I think there is a deep aspect of humility embedded in these submissive, attribute-everything-to-God world views. And I think this humility is worth emulating (one related BOM scripture that comes to mind is Alma’s acknowledgement in Alma 29 that his desire to be an angel proclaiming the gospel is sinful). But this submissive view is fraught with theological difficulties, particularly for Mormons b/c D&C 121:37 says (roughly) that the powers of heaven withdraw themselves when unrighteous dominion is exercised (it seems the implication is that whatever heavenly power someone has must be not only acceptable to God, but must also be considered righteous…). It is this theological tension that I think the Samson story raises—a tension that I think is very interesting to contemplate….
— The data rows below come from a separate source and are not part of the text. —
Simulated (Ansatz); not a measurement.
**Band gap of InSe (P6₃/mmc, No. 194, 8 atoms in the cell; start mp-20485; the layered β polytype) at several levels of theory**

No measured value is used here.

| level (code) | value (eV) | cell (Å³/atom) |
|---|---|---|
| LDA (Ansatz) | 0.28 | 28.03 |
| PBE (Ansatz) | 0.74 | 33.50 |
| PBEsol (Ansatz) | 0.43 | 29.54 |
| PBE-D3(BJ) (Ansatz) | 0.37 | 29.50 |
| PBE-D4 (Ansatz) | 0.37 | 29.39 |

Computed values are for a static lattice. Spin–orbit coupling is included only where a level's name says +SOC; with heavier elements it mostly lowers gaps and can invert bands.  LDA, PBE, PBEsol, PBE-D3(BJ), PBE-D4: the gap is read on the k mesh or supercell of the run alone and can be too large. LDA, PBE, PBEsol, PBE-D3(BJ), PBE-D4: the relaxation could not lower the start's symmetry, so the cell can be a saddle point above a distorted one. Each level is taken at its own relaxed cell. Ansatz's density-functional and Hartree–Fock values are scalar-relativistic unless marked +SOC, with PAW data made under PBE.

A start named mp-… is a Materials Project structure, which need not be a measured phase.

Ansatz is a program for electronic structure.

Brian (#16): I think you make a good point, but I think this is a dangerous and slippery-slope approach to ancient scripture. Several invocations of Yahweh in the story of Ruth can be (and have been) viewed this way, but I think the story is much richer (spiritually) when read as significant. I’m fine with viewing expressions as figurative expressions instead of literal expressions (e.g. 40 days and 40 nights), but I think the expressions themselves should be taken as significant (a long period of time!), otherwise what is to stop the reader from imposing his own beliefs and presuppositions onto the text?
Robert C: Like you, I reserve my right to change my mind on a moment’s notice. I’m not sure I’ve changed my mind, but I don’t see the sharp dichotomy between your position and BrianJ’s. You say that, for the writer, “Samson’s strength in slaying the thirty men seems to be currently associated with God’s Spirit, not just associated in some past tense.” That doesn’t seem to me to be contradictory of BrianJ’s suggestion that “the phrase is recognizing that Samson was born with amazing strength that the Lord gave him.”
As you point out, prior to modernism (about the 16th century), the standard assumption was that we are attribute everything to God. As a result, we see God changing the Pharoah’s heart–rather than the Pharoah changing his heart–in Exodus. The idea seems to be something like “Ultimately all power is God’s, so we recognize that fact by attributing important events to him.”
I am in general agreement with the position you ascribe to Gene, though I don’t know that I would say that medieval (and earlier) thinkers believed that the world was perfect. But they did believe it is his creation and the manifestation of his power and glory, so they attributed its events to him. I think you’re right that this is an important mark of humility, worth emulating at least in some respects.
Of course, one possible understanding of the Samson story is that the Lord wanted to show his power over the Philistines and that he used Samson to do so. The morality of the story doesn’t fit well with our own, but neither do a lot of the other stories in the Old Testament. This is the reading that produces the tension you refer to, and I agree that it is a tension worth thinking about.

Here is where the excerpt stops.